SEATTLE – The highlights were few and far between in this 27-7 loss to the Seahawks, who set the tone early with a physical nature for which the Cowboys just didn't have an answer. But like always, there are some hidden plays that will get overlooked, yet played a big part in the final outcome.
Here's a handful of plays or events that changed this game.
1. Opening coin toss – Typically I try to find five plays within the actual 60 minutes of the game, but this proved to be big. The Cowboys won the toss and always like to get the ball first. In this case, Felix Jones fumbled the kickoff and then an ensuing blocked punt for a score put the Cowboys in a 10-0 hole. Here they are thinking Tony Romo and the offense would run the first play, instead, they're down by three before a single snap is taken. Had they lost the toss and Seattle taken the ball, it's unlikely to think the Seahawks' conservative game play to open the game would've led to a long drive. The simple flip of the coin might have made this a completely different game altogether.
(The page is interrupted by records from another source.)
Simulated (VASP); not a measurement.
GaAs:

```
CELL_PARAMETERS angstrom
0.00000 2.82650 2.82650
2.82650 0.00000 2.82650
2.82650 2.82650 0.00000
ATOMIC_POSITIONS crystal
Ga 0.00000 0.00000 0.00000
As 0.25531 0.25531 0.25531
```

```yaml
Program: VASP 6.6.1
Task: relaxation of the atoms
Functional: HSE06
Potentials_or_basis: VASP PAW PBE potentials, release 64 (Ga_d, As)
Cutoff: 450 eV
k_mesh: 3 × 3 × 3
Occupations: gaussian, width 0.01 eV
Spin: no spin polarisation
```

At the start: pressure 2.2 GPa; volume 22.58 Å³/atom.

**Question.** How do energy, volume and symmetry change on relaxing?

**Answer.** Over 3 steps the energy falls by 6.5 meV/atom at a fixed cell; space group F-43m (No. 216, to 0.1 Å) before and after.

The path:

2. Carter's missed opportunity– While it's tough to harp on a defensive player who doesn't come up with a tough interception, Bruce Carter could've changed everything had he been able to snag Russell Wilson's pass over the middle on Seattle's first drive. The Seahawks settled for a field goal on the next play. Carter, who had a lot of running room to his right, would've likely saved three points there if he had caught the ball, and maybe seven, more assuming the Cowboys probably wouldn't have had a blocked punt.
3. Witten's first drop – While people might remember Jason Witten dropping the ball down the seam of the field in the second quarter, the Cowboys still scored on that drive. The most costly of his drops occurred on their first possession, when he dropped a third-down pass over the middle that should've moved the chains. On the next play, the Cowboys had the punt blocked for a touchdown and found themselves down 10-0. You can argue the Seahawks would've blocked the punt on the next drive, but teams play it differently the closer you get to the middle of the field. They may not have had the same block call on if the ball wasn't backed up as much.
4. Romo's interception – The Cowboys were down 10-0 but driving to get back in the game and possibly on the scoreboard. Tony Romo's pick to Brandon Browner erased that opportunity at the Seattle 24. The pass was going to Jason Witten over the middle. But if you look closer, there's a possibility Dez Bryant might have run the wrong route. Witten is coming across and has a step on his defender, but with Bryant turning inside to the middle, it brought Browner back into the play for the pick.
5. Lynch rumbles for 36 – With the Cowboys trailing 13-7, Seattle had a second-and-7 at their own 39. On what should've been a stop for no gain, Marshawn Lynch broke a tackle and then scooted for 36 yards to the Cowboys' 25. Two plays later, Seattle scored for a 20-7 lead.
- Dez Bryant's muffed punt might have changed things before halftime. The Cowboys called three timeouts to try and set something up. He dropped the punt at the Dallas 35. He had plenty of room to run, so if he could've gotten to midfield with a few seconds left, maybe the Cowboys could've run a play or two to get in field goal range.
- The NFL will likely come down hard on Seattle receiver Golden Tate for his blindside block on Sean Lee. If that's the case, it means the referees missed a big call there. Had a penalty been called on Tate, it would've been offset by the late hit called against Bruce Carter, giving the Seahawks another second-and-12, leading 20-7. Instead, the 14-yard scramble and questionable call on Carter gave Seattle a first down at the Dallas 49, and they eventually scored.